Did you know you’re a screenwriter?
Don’t believe me?
Well, I bet right now, you are writing a script. It might read something like…
SCENE: A calm Monday morning. The mindful and compassionate main character opens her computer browser to read a blog post about mindfulness while drinking an exactly-perfect-temperature coffee. The house is quiet. The week begins peacefully and the kind lady has a wonderful and productive week.
In Shefali Tsarbary’s book Out of Control, she writes that a not-insignificant portion of our stress comes from this crazy belief that things are going to go our way.

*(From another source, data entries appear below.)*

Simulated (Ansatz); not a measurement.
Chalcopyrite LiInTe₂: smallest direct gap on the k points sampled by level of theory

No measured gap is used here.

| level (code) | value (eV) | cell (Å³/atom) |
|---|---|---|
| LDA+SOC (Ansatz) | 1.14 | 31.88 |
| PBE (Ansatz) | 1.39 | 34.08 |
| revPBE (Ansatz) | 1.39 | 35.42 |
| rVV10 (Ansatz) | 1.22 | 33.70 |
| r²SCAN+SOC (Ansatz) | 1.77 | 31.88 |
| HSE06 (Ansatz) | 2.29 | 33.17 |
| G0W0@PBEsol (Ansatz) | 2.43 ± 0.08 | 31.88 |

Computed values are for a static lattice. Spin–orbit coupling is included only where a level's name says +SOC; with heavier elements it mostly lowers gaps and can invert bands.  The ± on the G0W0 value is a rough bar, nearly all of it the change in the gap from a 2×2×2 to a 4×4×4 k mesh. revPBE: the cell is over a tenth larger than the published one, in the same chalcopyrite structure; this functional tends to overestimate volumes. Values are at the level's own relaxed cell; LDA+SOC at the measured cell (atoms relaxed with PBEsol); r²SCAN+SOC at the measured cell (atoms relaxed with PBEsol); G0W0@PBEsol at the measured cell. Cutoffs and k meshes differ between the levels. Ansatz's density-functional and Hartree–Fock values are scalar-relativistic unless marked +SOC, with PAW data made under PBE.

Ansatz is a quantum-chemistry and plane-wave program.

Whether we realize it or not, we pretty much approach every day with a script (perhaps you have a cute name for yours, like “schedule” or “to-do list”). And when things start to go off-script, as they are wont to do…
… we tense up.
We might get angry.
We might wonder WHY ALL THE THINGS CAN’T GO THE WAY WE WANT THEM TO and WHY ALL THE PEOPLE CAN’T BEHAVE THE WAY WE WANT THEM TO.
We might even use unskillful language.
When I first read about this idea in Tsarbary’s book, I immediately laughed. I realized that I am an incredibly talented and optimistic screenwriter.
As evidence, I have written especially wonderful scenes for the following mini-dramas (let me know if you’ve seen them):
Suburban Parents Take Two Children Out for Dinner and They Behave Wonderfully
I Post a Political Meme on Facebook and Convince My Friends to Change Their Political Affiliation
I Get All My Work Done While the Children Play Together Without Arguing
I Devise Illustrated Morning and Bedtime Schedules That the Entire Family Will Follow Religiously and Thank Me Profusely for Having the Genius to Create
Eight-Year-Old Boy Realizes That Things Involving Poop, Barf, Farts, Burps, and Other Bodily Functions are NOT, in Fact, Funny or Appropriate and Agrees to Only Engage In Skillful Forms of Humor
It’s such an obvious and ridiculous behavior when we call ourselves out on it.
We probably wake up in the morning imagining ourselves in the starring role in the latest Hollywood release: The Amazingly Productive and Competent Individual with a Calm and Peaceful Family Life Who Gets Proper Exercise, Sleep, and Nutrition (sure to be a blockbuster). And then by midday we realize we’ve been relegated to supporting actor in Day Spent on Facebook and Instagram, After Panting While Going Up Two Flights of Stairs, Followed by Nachos and a Diet Coke for Lunch.
Wouldn’t it be nice if things DID go according to our script? And when our lovely family dinner turned into “I HATE broccoli!” and other forms of mealtime misery, we could yell “CUT!!! Wrong line!!! Okay, everybody, back to your places and let’s try this again….”
What we need to realize is…
Life Isn’t a Screenplay. It’s Improv.
I don’t know about you, but improv scares the shit out of me. It’s so…. unscripted… unplanned… and unpredictable. When I am in a “team-building” session and the trainer announces we’re going to play (god-forbid) “a fun get to know you game,” I panic. Will I look like an idiot? What will I say? Something no one knows about me??? ACK!! Couldn’t they have given us time to write and prepare and EDIT our introduction, for Pete’s sake?!? I’m in full-on fight-or-flight mode.
But THAT’S WHAT LIFE IS. I can make all the plans and preparations and edits that I want, but there’s always an uncertainty principle at work. I can’t control other people’s moods and agendas and opinions and histories and nervous systems and brain chemistries. I can’t control the weather or what someone else is going to say or what my eight-year-old will find funny or what foods my eleven-year-old will like today.
So I have to make peace with improv. I do this by understanding that the number one rule of improv is that YOU GO WITH IT. You play off the other person’s energy, and if they take the skit in a completely different direction, you go with them. You add your own flair to it, they respond to your energy, and they go with you.
Back and forth,
playing with energy,
not controlling or directing,
but initiating and responding and negotiating and allowing and compromising
and seeing the situation anew.
We might decide we need to rewrite the script, improve it, or ditch it altogether.
This doesn’t mean we shouldn’t make plans or to-do lists (the horror!); it means we should approach them with flexibility. It means we shouldn’t attach to one single vision of how things will turn out.
Because, usually, it’s the unscripted moments that make us laugh and bring us joy. It’s the unscripted moments that make life beautiful and painful and wonderful and tender.